Missouri football has long been building to this season. Will the Tigers meet the moment? (2024)

The signs of the moment are everywhere you look.

It’s 7 p.m. Saturday, Aug. 24, outside of Memorial Stadium in Columbia, exactly five days until it all starts. The university emblem pirouettes and pulses on Missouri football’s new north end zone videoboard, which in a couple short years will top $250-million worth of clubs and patios and patrons.

The length of Faurot Field away, the scoreboard over the $98-million south end zone facility is running a test: It’s Missouri 24, Murray State 3, with 14 minutes, 28 seconds to go in … the second quarter. Mizzou has 47 yards of total offense to the Racers’ 154. Don’t ask how that math shakes out.

MU students park their cars in the Memorial Stadium lots and mill around. Who among them will be there for the opener, among the group that sold out the allocated lot of student season passes by Aug. 21? How many of their families and friends are among the season-ticket holders who sold out the full allotment one week earlier?

The sun is forcing its way onto the mid-Missouri horizon after a day of thunder and lingering rain, hovering just above the $33-million Stephens Indoor Facility like a halo.

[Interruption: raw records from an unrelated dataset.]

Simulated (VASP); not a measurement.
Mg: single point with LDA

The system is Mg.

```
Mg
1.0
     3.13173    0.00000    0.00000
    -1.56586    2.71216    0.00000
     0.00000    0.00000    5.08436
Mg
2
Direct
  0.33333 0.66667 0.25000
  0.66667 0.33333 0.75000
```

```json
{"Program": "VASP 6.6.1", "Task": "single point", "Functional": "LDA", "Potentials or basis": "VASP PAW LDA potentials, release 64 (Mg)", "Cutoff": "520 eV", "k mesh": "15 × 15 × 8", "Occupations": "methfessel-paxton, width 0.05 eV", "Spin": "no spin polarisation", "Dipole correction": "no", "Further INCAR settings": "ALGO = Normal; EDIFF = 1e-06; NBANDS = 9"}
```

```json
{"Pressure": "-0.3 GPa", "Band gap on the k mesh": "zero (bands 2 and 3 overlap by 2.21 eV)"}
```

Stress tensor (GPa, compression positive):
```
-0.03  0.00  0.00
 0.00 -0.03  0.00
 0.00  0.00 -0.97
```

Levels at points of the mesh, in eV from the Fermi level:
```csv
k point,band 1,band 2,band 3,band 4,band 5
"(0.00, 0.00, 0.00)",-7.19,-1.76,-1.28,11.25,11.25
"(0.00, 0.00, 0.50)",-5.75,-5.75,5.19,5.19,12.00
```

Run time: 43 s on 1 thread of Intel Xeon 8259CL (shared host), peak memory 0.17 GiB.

This place has been getting in gear for a year like this for quite some time.

Sure looks ready.

Definitely feels ready.

The last thing left to ask: Is Mizzou ready for the moment?

Missouri football has long been building to this season. Will the Tigers meet the moment? (2)

More:Why Missouri football will be king under new Mizzou athletic director Laird Veatch

Missouri by all prognostication, speculation and preseason chatter is a candidate to play its way into contention for the first edition of the 12-team College Football Playoff.

The Tigers have opened the season as the No. 11-ranked team in the US LMB Coaches Poll and in the AP Top 25, and barring a major upset against FCS outfit Murray State in the season-opener Thursday night on Faurot Field, will move into the top 10 courtesy of No. 10 Florida State’s Week 0 loss.

The Tigers went 11-2 last season in a dream — and mostly unexpected — year that has catapulted the Columbia team into a new realm of national conversation.

And everything, from the facilities to the roster to the schedule to the expanded playoff, appears to be coalescing at exactly the right time.

Every one of Mizzou’s games this season falls into one of the following four categories:

  • On Faurot Field (Auburn; Oklahoma and five more).
  • Against a team the Tigers handily beat last year (vs. Vandy; at South Carolina; vs. Arkansas).
  • Against a team with a new head coach (at Texas A&ampM; Alabama; and Mississippi State).
  • UMass.

So good you’d think they picked it themselves. Even a couple of the more gruesome games — at Texas A&ampM; versus Oklahoma —get the physical relief of an idle week before them. That’s likely as good as it gets in a modern Power conference.

And if not now, then when?

“I feel pretty confident that we're two-deep in just about every position,” Drinkiwtz said Aug. 10. … “For us, it's about continuing to establish that competitive depth in special teams and making sure that 35, 36 (players) are able and ready to win in the SEC.”

It’s presumably the last year of Luther Burden III, the electric wide receiver who, in some ways, has changed the caliber of recruit Missouri is able to chase. It’s the last run of games for the Tigers’ third-year starter at quarterback, Brady Cook. The offensive line is as promising as a Drinkwitz team has boasted, and there’s no shortage of playmakers hoping to reap the rewards.

There’s credible questions on the defense. Ten starters and key role players left at the end of last season, with five players selected in the 2024 NFL Draft. Tack on a new defensive play-caller in Corey Batoon, and that’s some serious upheaval.

Can the new cornerbacks step up? How about the defensive line, where a first-rounder and a slew of rotation pieces are gone? That’s for the games to sort out, but a top-10 transfer haul and top-20 recruiting class made possible by being well ahead of the game in the NIL sphere appears to have plugged some of the major gaps.

“I don't know that we have any tangible proof that we can be good or not. I think you'll find out if you're good when you play. I mean, that's the thing about football, is every year it starts completely over. … We get to start measuring ourselves versus opponents now. That's the reality of football, and that's why competition and football's the greatest game in the world, because you don't get to talk about, you get to be about it."

Yes, they’ll play all the games. The Tigers’ record will be their record and the CFP committee will decide if that's good enough for a meaningful December matchup.

But on Thursday, in the waning moments before kickoff on Faurot Field and the first signs of whether Mizzou will "be about it," it’s worth asking …

When was the last time —and when may be the next — it felt like this?

More:Missouri football releases full depth chart for 2024 season. See who made it here

More:Which transfer will have the biggest impact on Missouri football’s season? 5 candidates

Missouri football has long been building to this season. Will the Tigers meet the moment? (3)
Missouri football has long been building to this season. Will the Tigers meet the moment? (2024)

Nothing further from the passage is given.